Some digging revealed that the new farmer colony worrying Freidel near El Peru is not at all a unique phenomenon. Today there are more than 1,100 ongoing land disputes in Guatemala, a country where 2 percent of the landlords own 62 percent of all farmland and 94 percent of the population is left with 18 percent of the soil that can be cultivated. This is the worst distribution inequality in Latin America, and the country’s special prosecutor for human rights had already warned that the land battle was going to blow up if left unaddressed. Landless farmers have staged mass demonstrations, seized oil wells, and held tourists captive to publicize their plight. Like the others, the farmers in the new colony near El Peru were openly defying the authorities when they cleared land to feed their families. It just didn’t make sense to me that men involved in criminal activity would make such a high-profile, confrontational stand.

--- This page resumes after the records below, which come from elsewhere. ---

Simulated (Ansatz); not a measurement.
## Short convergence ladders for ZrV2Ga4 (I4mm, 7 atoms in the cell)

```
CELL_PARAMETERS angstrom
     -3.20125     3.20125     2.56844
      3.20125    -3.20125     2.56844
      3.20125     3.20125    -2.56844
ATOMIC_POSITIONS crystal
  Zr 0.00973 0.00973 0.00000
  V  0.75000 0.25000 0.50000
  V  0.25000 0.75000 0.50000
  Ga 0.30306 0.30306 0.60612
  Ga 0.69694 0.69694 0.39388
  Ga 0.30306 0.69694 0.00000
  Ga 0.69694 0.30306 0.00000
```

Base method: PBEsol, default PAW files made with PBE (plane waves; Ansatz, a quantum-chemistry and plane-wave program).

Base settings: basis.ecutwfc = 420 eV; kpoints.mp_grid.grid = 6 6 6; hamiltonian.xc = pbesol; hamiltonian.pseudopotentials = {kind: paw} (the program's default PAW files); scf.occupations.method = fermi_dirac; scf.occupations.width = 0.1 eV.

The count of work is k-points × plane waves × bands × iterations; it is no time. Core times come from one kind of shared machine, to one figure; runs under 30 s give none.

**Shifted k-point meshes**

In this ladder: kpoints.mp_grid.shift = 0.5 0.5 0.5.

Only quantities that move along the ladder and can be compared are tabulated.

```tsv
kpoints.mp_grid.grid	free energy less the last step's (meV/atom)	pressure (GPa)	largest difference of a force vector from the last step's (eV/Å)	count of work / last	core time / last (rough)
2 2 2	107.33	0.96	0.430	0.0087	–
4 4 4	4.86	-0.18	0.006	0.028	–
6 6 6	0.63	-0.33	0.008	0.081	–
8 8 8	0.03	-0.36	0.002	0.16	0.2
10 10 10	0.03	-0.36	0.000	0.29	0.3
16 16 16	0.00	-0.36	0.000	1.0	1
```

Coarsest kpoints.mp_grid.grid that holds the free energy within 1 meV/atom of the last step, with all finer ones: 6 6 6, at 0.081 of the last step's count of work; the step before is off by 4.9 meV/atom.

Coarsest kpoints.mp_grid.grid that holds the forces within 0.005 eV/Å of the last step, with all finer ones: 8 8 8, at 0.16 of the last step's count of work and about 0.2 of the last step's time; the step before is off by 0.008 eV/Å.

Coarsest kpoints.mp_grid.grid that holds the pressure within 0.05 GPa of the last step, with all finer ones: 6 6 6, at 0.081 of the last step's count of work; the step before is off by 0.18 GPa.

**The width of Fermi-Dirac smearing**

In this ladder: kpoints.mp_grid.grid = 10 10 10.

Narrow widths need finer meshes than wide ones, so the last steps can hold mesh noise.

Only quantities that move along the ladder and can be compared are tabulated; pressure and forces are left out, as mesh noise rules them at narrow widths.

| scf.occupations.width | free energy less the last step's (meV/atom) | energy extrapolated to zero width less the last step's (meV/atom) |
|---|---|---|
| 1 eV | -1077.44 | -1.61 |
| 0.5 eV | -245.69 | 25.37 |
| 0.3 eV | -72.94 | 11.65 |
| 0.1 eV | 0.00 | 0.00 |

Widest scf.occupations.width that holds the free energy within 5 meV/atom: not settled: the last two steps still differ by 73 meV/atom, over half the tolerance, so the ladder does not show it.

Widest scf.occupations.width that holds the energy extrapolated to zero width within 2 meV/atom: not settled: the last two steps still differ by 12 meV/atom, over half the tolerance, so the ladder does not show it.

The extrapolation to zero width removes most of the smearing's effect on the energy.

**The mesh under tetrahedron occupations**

I tried to get in touch with the director of the NGO who knows Paso Caballos well. Surely, Rosa Maria Chan at ProPeten could help me understand the dynamics on the ground. I called her office and left messages in Spanish with everyone who picked up the phone. I wheedled her cell-phone number out of a secretary and filled up her voice mail. Then, by e-mail, I sent Chan a set of detailed questions in Spanish. What was going on with this new community near El Peru? Did any of the men who’d split off from Paso Caballos have ties to the drug trade? Or were they just trying to grow food like everybody else? If the army did make a strong response, would innocent citizens be at risk?  She never responded, which is common in our business, but this particular cold shoulder bugged me. Why wouldn’t she want to get the word out about the troubles of her fellow Mayans? It made no sense, and it made me mad until I saw a report that  activists who support the land rights movement were being assassinated.  

I did get through to Richard Hansen, another American archaeologist who wants to leverage the tourist trade. Hansen’s huge Mirador Basin project has been written up twice in the Wall Street Journal. Like Freidel, Hansen hopes to attract tourists who initially come to Guatemala to see Tikal. Freidel told me it was Hansen who arranged for General John Craddock, then in charge at U.S. Southern Command, to take a helicopter tour over the Laguna del Tigre park in 2006. After this trip, Craddock declared the park an “ungoverned space€VbCrLf and praised the Guatemalan government for activating a joint army-police task force. In the same article, the general mistakenly located Tikal inside the Laguna del Tigre park and lumped the squatter communities together with drug gangs as bad guys.

Logistically, Hansen doesn’t think it would be hard to shut down the drug trade. “I shake my head,” he said during our telephone interview. “All it would take is four Apache helicopters out there with rocket pods and an order to shoot to kill.”

As I neared my deadline, a new report about the crisis in Guatemala began to percolate globally. One month after I learned that farmers were setting slash-and-burn fires in the new colony near El Peru, Reuters dropped a story about fires being set 10 miles farther north, near a Mayan ruin called La Corona. From Guatemala City, Brendan Kolbay wrote that a team of American and local archaeologists had to put down their digging tools and pour buckets of water on flames near the excavation. The headline: “Drug Gang Jungle Fires Threaten Guatemalan Ruins.”

“Wow,” I thought, “some brilliant journalist has finally found hard evidence that the fires are being set by the cartels and their henchmen, not just by hungry farmers.”

No such luck. The report was the usual jumble of conjecture and secondhand information. The archaeologists told Kolbay that illegal settlers had started the fires, and he correctly noted that these invaders “see the archaeologists as a threat.”Facts in the report linking farmers to drugs: zero. Interviews with settlers: none. Hundreds of miles from the smell of smoke, the American reporter simply took dictation over the phone from a scholar who did not want his research interrupted. The archaeologist divined that the fire-starters were the puppets of drug dealers, and Kolbay jotted down that this was “likely” the case. Out around the world went the verdict, to shape future stories and the policies of nations.

I read the report four times and shook my head. I thought about Paso Caballos-the old lady with the bowl of corn on her head, the giggling kids, and the men who work 12-hour days in the fields just to keep skin and bones together. They are blood descendants of the people who built the pyramids that archaeologists want to study in peace. But the farmers have to live in their troubled country all year long, where no action hero seems poised to rescue them anytime soon.